Do You Really Need A Deed?

The Illinois Appellate Court, Second District, in In re Estate of Mendelson[1] examined an issue of first impression for Illinois courts regarding the need to re-title real property when a grantor of a revocable trust intends it to become a part of a trust’s corpus.

Here’s a summary of the pertinent facts of Mendelson:

· Ms. Mendelson, a mother of four sons, owned her primary residence.

· Shortly after Michael, one of her sons, moved in with her, she executed a deed transferring title to her home in joint tenancy with Michael and her (“Joint Tenancy Deed”). The Joint Tenancy Deed was never recorded.

· After executing the Joint Tenancy Deed, Ms. Mendelson created a revocable trust that provided for an equal distribution of her assets among her four sons upon her death (“First Trust”). Additionally, she executed a Deed in Trust transferring title of her home into the First Trust (“Deed In Trust”). The Deed In Trust was recorded.

· Several years later, Ms. Mendelson revoked the First Trust and created a new trust (“Second Trust”). The Second Trust identified her home as part of the trust property and specifically provided that it was to be distributed to Michael upon her death.

· Shortly after creating the Second Trust, Ms. Mendelson died.

· Immediately thereafter, Michael recorded the Joint Tenancy Deed.

· Ms. Mendelson’s estate filed a petition to determine the proper distribution of the home.
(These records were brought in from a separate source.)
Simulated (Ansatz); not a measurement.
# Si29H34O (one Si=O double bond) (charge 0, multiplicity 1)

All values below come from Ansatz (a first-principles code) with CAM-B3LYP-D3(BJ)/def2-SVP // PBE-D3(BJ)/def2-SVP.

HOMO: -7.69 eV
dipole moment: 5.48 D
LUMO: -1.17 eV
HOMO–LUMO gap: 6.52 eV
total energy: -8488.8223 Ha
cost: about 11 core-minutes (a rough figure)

· The trial court found that the home should be divided evenly among Ms. Mendelson’s four sons, claiming that the Joint Tenancy Deed did not validly transfer the property due to a lack of facts that supported Ms. Mendelson’s delivery of title to Michael, as joint tenant.

· Because the First Trust was revoked and the home was not re-registered by deed into the Second Trust, the trial court found that the home was a part of the decedent’s probate estate, yielding an equal distribution among the decedent’s four sons.

· Michael appealed this decision.

The Second District ruled on three issues regarding the distribution of Ms. Mendelson’s former residence. First, the Second District upheld the trial court’s finding that the purported interest being transferred in the Joint Tenancy Deed was not delivered to Michael, as a joint tenant, due to facts that indicated as such. Furthermore, the Second District affirmed that the Second Trust properly revoked the First Trust. These two conclusions left one issue to be resolved: whether the law required Ms. Mendelson’s home to be transferred by deed into the Second Trust or whether the references to the home in the instrument creating the Second Trust were sufficient to acknowledge that the home was a part of the Second Trust’s corpus. The Second District found the latter to be true.

Relying on a Kentucky court of appeals case and the Restatement (Third) of Trusts (“Restatement”), the Second District found that the home was validly transferred into the Second Trust, thus allowing the home to be distributed to Michael.

Citing to Ladd v. Ladd, the court stated:

“[N]o authority appears to require that a settlor, who also names himself as trustee of a revocable living trust, must convey his property to the trust by separate instrument. To the contrary, all of the authorities support the conclusion that a declaration by the settlor that he hold the property in trust for another, alone, is sufficient.”[2]

Furthermore, the Mendelson court relies on a comment in the Restatement by stating:

“[T]he law [does not] ordinarily require acknowledgment or recordation, or other formal change in ownership records or documents of title, for the effective creation of the trust. Even additional statutory formalities, such as those applicable to transfers of land requiring that a document be sealed, attested, acknowledged, or recorded, ordinarily are not essential to effect a valid transfer as between transferor and transferee.”[3]

As a result, the Second District firmly held that a settlor who also names himself a trustee of a revocable living trust does not have to convey his property to the trust by separate instrument.

Does this mean that practitioners should not be concerned about re-titling real property into trusts by using deeds as part of the estate planning process? No. In fact, practitioners should ensure that all records, specifically deeds, records of title, and schedules of assets attached to trusts, clearly indicate the intention of the parties when transferring title to property. Confliction causes confusion. Confusion often leads to litigation, which is something that clients hope to avoid when they create an estate plan.

[1] 2015 IL App (2d) 150084.

[2] 323 S.W.3d 772, 778 (Ky.Ct.App.2010).

[3] Restatement (Third) of Trusts § 10 cmt. c (2003).